ELECTION PRIMER
The Herald & News
Published: 03/17/2000
I once supervised a polling place, where they put me in charge of a poll worker with an artificial hand and a poll worker who couldn't read. For the entire, agonizing 12-hour shift, the artificial hand guy proudly insisted on being the one who tore off the ballot stubs. So the only job left for the man who couldn't read was to look up voters' names in the election roster. The fate of the free world depended on these men, and one of them kept hitting up the voters for cigarettes and asking me if he could ``go outside and play with the puppy.''
Now, these guys would also have to speak two languages.

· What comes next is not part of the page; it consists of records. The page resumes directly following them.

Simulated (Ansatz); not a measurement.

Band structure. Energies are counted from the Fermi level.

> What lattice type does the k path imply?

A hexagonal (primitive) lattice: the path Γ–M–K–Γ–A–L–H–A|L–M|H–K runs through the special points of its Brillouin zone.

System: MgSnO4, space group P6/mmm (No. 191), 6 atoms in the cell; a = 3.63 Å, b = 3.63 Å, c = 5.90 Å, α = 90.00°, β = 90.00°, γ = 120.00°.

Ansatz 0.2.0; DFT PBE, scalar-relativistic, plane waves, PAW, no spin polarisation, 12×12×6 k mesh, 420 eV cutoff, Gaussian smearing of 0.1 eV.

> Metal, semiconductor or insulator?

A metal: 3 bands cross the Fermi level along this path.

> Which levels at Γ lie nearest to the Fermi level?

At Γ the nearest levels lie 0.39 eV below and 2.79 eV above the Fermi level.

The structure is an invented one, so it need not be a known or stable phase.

The state attorney general's office recently visited Passaic County and said in no uncertain terms that poll workers must give Spanish explanations for voting instructions such as this:
``Constitutional officers are elected during odd numbered years and on a staggered basis, with the exception of the Clerk of the Court who serves eight years and can arrive at work in a tri-cornered hat and a bathrobe. House of Delegate members are elected for two years in odd numbered years unless the election falls on Flag Day, in which case they are elected in non-consecutive increments of 20 minutes. Remember to floss. Heil Hitler.''
That sort of thing is clear enough to most of us. But as we celebrate St. Patrick's Day, let us not forget we were all immigrants to this country once, except of course the French. And life is tough for a newcomer. When my parents emigrated from Montreal in 1957, they brought nothing with them except the clothes on their backs and a suitcase full of government secrets. But they survived through the generosity of our new neighbors, who often told us, in their spirited country way, ``We never seen a Jew before!'' and who helped us along by paying 50 cents apiece to feel the bumps on our heads.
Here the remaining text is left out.